Home: Tel Aviv, Israel
Why She’s On Our Radar: Music video director Alma Har’el’s first foray into feature filmmaking, “Bombay Beach,” has been winning over critics and audiences after premiering at last year’s Berlin Film Festival. It’s since played at a number of festivals including Tribeca, where it won the Best Documentary Feature award. Our own Eric Kohn gave it an A out of the festival, saying “Alma Har’el’s directorial debut takes a nonfiction setting and displays its haunting qualities in poetic terms.”
More About Her: Born in Israel, Har’el is best known for her frequent collaborations with singer Zach Condon of the band Beirut. Her video for the band’s “Elephant Gun” was chosen as one of the best videos of the decade in 2010 by Paste Magazine. (Beirut composed the soundtrack for “Bombay Beach.”) The documentary tracks the lives of a diverse group of people living in Bombay Beach, one of the poorest communities in southern California on the shores of the Salton Sea.
What’s Next: “I have two things that I’m working on now,” Har’el said. “They both have a documentary aspects, but they have also actors in them. They’re more in the direction of narrative.”
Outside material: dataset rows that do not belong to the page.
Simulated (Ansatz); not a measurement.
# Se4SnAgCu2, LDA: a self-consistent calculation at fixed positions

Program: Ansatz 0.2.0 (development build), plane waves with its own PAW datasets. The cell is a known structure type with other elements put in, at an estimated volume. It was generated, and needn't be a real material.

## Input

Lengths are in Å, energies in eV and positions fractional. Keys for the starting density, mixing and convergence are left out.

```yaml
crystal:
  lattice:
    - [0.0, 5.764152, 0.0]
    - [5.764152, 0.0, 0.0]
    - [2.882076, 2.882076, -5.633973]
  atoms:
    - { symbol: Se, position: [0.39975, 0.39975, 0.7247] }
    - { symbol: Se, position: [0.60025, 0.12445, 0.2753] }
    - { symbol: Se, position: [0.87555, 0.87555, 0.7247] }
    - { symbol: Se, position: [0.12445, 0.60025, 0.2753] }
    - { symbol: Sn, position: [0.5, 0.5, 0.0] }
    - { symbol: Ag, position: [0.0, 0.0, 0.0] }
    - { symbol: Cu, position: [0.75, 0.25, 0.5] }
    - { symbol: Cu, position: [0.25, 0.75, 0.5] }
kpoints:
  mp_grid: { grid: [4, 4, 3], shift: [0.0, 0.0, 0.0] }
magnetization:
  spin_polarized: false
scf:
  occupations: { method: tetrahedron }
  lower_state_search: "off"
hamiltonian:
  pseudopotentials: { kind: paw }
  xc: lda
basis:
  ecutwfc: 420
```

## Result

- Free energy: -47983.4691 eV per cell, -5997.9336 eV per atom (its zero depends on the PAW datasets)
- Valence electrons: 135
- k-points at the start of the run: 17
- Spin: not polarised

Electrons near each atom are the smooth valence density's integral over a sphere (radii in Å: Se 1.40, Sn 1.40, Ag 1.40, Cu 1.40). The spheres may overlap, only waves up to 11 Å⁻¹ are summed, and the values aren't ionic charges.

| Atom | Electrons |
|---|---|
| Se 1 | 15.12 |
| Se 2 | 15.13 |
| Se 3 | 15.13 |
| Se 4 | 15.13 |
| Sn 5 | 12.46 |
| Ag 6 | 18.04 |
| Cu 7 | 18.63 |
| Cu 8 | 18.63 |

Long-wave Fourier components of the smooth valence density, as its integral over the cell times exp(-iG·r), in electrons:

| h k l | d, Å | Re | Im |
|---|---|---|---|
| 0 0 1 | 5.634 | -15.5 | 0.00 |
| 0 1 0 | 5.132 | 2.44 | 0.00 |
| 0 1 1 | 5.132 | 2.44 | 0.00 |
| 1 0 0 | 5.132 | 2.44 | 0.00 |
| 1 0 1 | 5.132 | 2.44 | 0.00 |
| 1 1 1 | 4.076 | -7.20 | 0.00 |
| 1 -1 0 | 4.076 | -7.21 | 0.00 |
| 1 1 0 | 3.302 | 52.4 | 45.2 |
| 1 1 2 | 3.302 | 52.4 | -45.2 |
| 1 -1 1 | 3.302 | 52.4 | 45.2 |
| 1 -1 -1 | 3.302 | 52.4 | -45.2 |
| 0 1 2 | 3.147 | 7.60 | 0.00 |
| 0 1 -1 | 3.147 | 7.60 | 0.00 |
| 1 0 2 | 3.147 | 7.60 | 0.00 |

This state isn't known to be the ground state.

How did you come upon Bombay Beach?
I was at the Coachella music festival with the band Beirut, who I’ve been working with since I moved here about four years we ago. We wanted to complement some of the footage we already shot in LA for this small music video. We had no money. I couldn’t bring a cinematographer, so I chose to shoot it myself.
I kind of wandered around looking for a location with a friend of mine. He took me to the Salton Sea. Immediately it made me think of all these places I know in Israel like the Dead Sea and these desert towns. So we just started driving there and as we pulled in, the sight of the sea and the desert was so striking. I just feel when I’m there… it’s like a lost and found. That’s how you feel there. You feel lost and found. You don’t know where you are. You know you can’t stay, but you feel so found in a lot of ways. I love that feeling. I wanted to capture it and I wanted to know who lives there.
It was really interesting to see all these photographers who would show up at sunset. They just kind of stand and shoot the birds, the sunset and the ruined buses. You then realize that people live here, probably confused by why these people show up. So I was curious as to who lives there. I just kind of assumed they had great stories.
I couldn’t get money to make the film so I moved there for a few a few months, figuring I could find stories as it went along.
What did the residents of Bombay Beach make of you? Was it hard getting the subjects you chose to open up to you?
I think they just didn’t take me very seriously for a while. Who’s this crazy girl with curls that just landed here? I don’t think anybody thought that out of what I was doing by myself with a small camera, a movie would would get made. I didn’t even know that.
What was your chief intention going into it?
I wanted it to be a feature. I didn’t know I wanted it to be a documentary. I didn’t know what what we were going to do. I knew I wanted to have dances and have them come out of their lives. But I didn’t know how to achieve that. Their stories ended up becoming so fascinating.
How do you describe the film now? A lot of people seem to be divided on whether it’s a straight-up documentary or a hybrid of some sort given the elaborately staged dance sequences that pop up throughout.
To be honest, I couldn’t care less how people define it. I think what matters is how you treat your subjects. They’re your collaborators. I think that the rest of it is righteous. I just have no idea how this discussion begins to be interesting. But if it is, I’m happy to have it. I just have nothing interesting to say about it. To me the only thing that’s interesting is to connect with the people I’m filming and do something creative together.
I see it as a documentary because it tells their story.